Long Reach to Clowes Lock, wall

4 locks today; 1 close by, then 3 kinda clumped together. Once you get into the first lock, they'll tell you you're going to do all the rest with these very boats. So not point in speeding.

Today we traveled ahead of Highwind. This section was a little twisty, a skinny, and a little narrow. Thus the 10 kph limits. Once we got to the first lock around 8:45 am we saw several other boats already waiting for lockage, which started at 9.

Due to sizes and priorities, inQuest locked with a couple of other boats before Highwind. Everyone in our group was fairly well behaved, which made getting the last 3 locks done pretty easy. We coordinated with Clowes Lock to stay. Due to timing we needed to help out and crew Highwind at the last lock.

In the locks with vacay boaters.
Lots of them this time of year.
Hannah and David locked with some ill-behaved fast boats that jammed at 20 knots between locks. Too bad they don't get fined for that. 

By the end, we were snug on the wall by 1 pm.

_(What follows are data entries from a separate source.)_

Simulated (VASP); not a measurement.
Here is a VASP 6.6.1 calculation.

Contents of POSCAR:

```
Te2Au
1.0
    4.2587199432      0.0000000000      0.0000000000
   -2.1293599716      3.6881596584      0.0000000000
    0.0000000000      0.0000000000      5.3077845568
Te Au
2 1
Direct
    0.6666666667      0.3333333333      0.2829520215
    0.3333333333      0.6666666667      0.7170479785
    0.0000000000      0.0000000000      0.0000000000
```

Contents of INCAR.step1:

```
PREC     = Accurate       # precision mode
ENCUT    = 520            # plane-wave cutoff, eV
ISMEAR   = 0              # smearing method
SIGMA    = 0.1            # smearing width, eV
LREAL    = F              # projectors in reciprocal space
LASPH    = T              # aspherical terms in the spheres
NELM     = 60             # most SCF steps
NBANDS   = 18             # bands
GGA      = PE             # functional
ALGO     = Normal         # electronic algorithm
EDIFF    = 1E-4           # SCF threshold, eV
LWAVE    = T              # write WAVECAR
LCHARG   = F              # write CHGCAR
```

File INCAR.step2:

Every one of these locks has had wonderful park space around them, including mowed lawns, picnic tables, and walking/biking paths. During a tour we were told that the reason the Rideau existed was fear of Americans. Apparently, after the war of 1812 -- where America tried to overtake some key cities in Canada -- the Canadians were concerned the US would do something nefarious, like prevent the movement of goods or troops along the coasts of the Great Lakes and the St. Lawrence River. So they built the Rideau canal. It didn't take long for them to be obsolete (because we had zero interest since then in Canadian soil) and they solely exist as parks for the people, and a fun way to travel for rec boats. Like us.

We got held up for a immobile boat. 2 guys were walking
is up the channel wall. We stayed in the lock until they got to us.

If you zoom this pic you can see real lilies on the lily pads.